This is a classic French braise that I learned from my mentor, Daniel Boulud, and one that we always had on the menu at Café Boulud in Manhattan, where I was the chef for seven wonderful years before moving back to the Twin Cities to open Spoon and Stable. My home-kitchen-friendly version of the dish is a great way to learn a few important tenets of braising: the importance of getting a good sear on the chicken, reducing two (!) bottles of red wine to intensify the flavor of the liquid, and turning the meat over a few times while it cooks to ensure even doneness. My favorite accompaniment for rich, earthy coq au vin is crispy, buttery spaetzle, which is surprisingly easy to make and doesn't require any special equipment (though if you have one of those spaetzle-makers, feel free to use it).

Technique tip: You might notice that this braise is cooked uncovered. Unless I'm cooking large cuts of meat, I actually prefer braising with the pan uncovered, as it lets moisture evaporate and intensifies the braising liquid.


Chicken Stock
  • 1 whole chicken (3½ to 4 pounds)
  • 4 quarts water (or chicken stock for a richer stock)
  • 1 leek, white and light-green parts only, roughly chopped
  • 1/2 fennel bulb and fronds, roughly chopped
  • 2 ribs celery, roughly chopped
  • 2 medium yellow onions, roughly chopped
  • 6 cloves garlic, smashed
  • 2 sprigs thyme
  • 2 bay leaves
  • 5 sprigs parsley
  • 3 large eggs
  • 1/3 cup whole milk
  • 1/3 cup plain Greek yogurt
  • fine sea salt
  • 2 cups all-purpose flour
  • olive oil, as needed
  • 2 tablespoons unsalted butter
  • teaspoons minced chives
Coq au Vin
  • 2 (750-milliliter) bottles full-bodied dry red wine
  • 1 whole chicken (about 3½ pounds), separated into 2 breasts, 2 thighs and 2 drumsticks
  • 2 ribs celery, cut into 2-inch batons
  • 8 cloves garlic, smashed
  • 1 pound small button mushrooms, cleaned and halved
  • 1/2 pound pearl onions, peeled
  • 1/4 pound slab bacon, cut into 1/4-inch batons
  • 1 herb sachet (4 thyme sprigs, 1 fresh bay leaf, 1 teaspoon coriander seeds and 1 teaspoon cracked white peppercorns tied up in cheesecloth with butcher's twine)
  • salt and freshly ground black pepper
  • 2 tablespoons olive oil
  • 2 tablespoons all-purpose flour
  • 2 cups chicken stock (recipe above)
  • 1/4 bunch parsley, leaves picked
  • spaetzle (recipe above)


For the chicken stock:


In a stockpot, combine all the ingredients. Cover and bring to a boil over high heat. Uncover the pot, reduce the heat to a gentle simmer and cook for 1½ hours.

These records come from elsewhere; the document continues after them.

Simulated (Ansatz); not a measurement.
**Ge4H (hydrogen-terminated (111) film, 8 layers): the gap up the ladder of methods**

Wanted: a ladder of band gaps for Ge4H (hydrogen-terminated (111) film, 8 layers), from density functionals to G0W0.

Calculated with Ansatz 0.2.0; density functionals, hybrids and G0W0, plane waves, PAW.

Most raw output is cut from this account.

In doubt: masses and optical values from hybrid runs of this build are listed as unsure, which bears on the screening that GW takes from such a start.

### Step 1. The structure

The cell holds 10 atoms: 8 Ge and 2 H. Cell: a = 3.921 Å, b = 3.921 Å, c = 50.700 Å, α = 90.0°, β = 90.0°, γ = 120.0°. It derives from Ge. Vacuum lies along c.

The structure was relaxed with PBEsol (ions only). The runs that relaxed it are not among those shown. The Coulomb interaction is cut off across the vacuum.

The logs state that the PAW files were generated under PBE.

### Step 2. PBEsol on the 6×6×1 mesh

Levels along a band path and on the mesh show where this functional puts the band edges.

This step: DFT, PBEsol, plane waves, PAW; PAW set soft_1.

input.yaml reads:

Remove from the heat and remove the chicken from the pot. Set aside. Strain the liquid into another pot and discard the solids.


Once the chicken is cool enough to handle, shred the meat from the bones using your hands and reserve for another use. Some sections, like the breast, benefit from dicing with a knife to make equal 1-inch pieces. Discard the skin and bones. The stock can be refrigerated for up to 4 days or frozen for up to 6 months.

For the spaetzle:


In a bowl, whisk together the eggs, milk, yogurt and 1 teaspoon salt until well-combined. Using a rubber spatula, add half of the flour and stir until hydrated. Add the rest of the flour and stir until the remaining flour is hydrated, forming a thick batter. Let the batter rest for 20 minutes.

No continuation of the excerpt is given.